I think it would make more sense to name such a method `#identical?`, since that is what it is doing --*comparing identity*. Over a sufficient period of time the current use of `#equal?` can be deprecated and possibly made better use of with a different definition. I realize this is not a minor change. This transition would probably be much like the one from #id to #object_id.
The reason I propose this, and why it is an issue for myself, is in of the design of assertion frameworks. For example, #assert_equal is a comparison of #==, not #equal?. We run into this naming conundrum and end up having to use assertion names that don't correspond well to the names of the underlying comparison. So that's the practical reason. But formally speaking, I think #identical? also better b/c it is more precise.
History
Updated by peter_v (Peter Vandenabeele) 4 months ago
+1
One could also be even more descriptive: "same_object?"
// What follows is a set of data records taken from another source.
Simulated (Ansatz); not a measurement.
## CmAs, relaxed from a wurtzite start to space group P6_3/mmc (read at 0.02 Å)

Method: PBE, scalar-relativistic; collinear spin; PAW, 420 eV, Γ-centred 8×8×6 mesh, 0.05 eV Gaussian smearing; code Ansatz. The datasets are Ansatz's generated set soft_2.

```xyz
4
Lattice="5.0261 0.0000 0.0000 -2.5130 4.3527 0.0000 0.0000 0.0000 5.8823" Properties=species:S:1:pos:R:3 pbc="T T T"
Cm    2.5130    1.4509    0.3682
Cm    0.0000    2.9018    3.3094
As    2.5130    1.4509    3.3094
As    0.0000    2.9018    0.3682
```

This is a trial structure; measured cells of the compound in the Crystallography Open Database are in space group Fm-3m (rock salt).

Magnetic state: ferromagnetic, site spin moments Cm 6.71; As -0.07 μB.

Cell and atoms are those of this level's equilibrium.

Updated by kernigh (George Koehler) 3 months ago
The name of #equal? is part of a pattern.
In Common Lisp:
(eq a b) ; most strict (eql a b) (equal a b) (equalp a b) ; least strict
In Ruby:
a == b # least strict a.eql? b a.equal? b # most strict
If #equal? loses its name, the pattern would be less obvious. Also, #eql? would lose its position between #== and #equal?.
If #equal? loses its name, I suggest that #eql? also loses its name.
- #equal? might become #identical? or #same_object?
- #eql? might become #hash_equal?
I guess that #eql? must not lose its name, because too much Ruby code already calls or defines #eql?.